Back to Quickwit

Split format

docs/internals/split-format.md

0.8.21.4 KB
Original Source

Split format

Quickwit's index are divided into small independent immutable piece of index called split.

For convenience, a split consists in a single file, with the extension .split.

In reality, this file hides an internal mini static filesystem, with:

  • the Tantivy index files (.idx, .pos, .term...)
  • a Quickwit specific file with the list of fields, including those indexed as part of a JSON type. It contains the field name, type and capabilities.

The split file data layout looks like this:

  • concatenation all of the files in the split
  • a footer

The footer follows the following format.

  • a json object called BundleStorageFileOffsets containing the [start, end) byte-offsets of all files.
  • the length of this json (8 bytes little endian)
  • a hotcache, a small static cache that contains some important file sections.
  • the length of this hotcache (8 bytes little endian)

This footer plays a key role a very important role in quickwit. It packs in one read all of the information required to open a split.

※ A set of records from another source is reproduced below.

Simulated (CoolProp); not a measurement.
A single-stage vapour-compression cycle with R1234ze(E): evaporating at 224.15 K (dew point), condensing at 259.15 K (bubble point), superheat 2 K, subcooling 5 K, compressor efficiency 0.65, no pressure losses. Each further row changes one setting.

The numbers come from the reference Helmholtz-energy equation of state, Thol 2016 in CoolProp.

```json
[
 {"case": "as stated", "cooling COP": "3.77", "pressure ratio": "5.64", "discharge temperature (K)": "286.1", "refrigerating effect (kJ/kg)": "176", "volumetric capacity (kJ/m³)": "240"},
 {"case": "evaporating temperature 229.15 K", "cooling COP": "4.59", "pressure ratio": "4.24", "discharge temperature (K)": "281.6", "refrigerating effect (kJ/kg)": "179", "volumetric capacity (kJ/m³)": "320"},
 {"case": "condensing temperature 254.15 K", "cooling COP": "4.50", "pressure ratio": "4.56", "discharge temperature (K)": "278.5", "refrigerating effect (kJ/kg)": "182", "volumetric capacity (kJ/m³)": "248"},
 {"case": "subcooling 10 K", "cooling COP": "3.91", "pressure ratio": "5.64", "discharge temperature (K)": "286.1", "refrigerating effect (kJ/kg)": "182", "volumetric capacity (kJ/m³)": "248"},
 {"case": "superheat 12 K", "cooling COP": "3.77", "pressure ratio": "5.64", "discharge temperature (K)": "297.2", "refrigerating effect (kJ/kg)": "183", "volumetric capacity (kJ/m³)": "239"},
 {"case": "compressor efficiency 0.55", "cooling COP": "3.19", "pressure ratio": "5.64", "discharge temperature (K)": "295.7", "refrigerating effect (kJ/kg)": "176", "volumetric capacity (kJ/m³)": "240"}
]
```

When opening a file from a distant storage, Quickwit's metastore stores the byte offsets of this footer to make this read possible.

If this footer offset information is not available, for instance if the split is just a file on the filesystem, it is still possible to open it by reading the last 8 bytes of the split (encoding the length of the hotcache), deducing the position of the meta information and unpacking this in turn.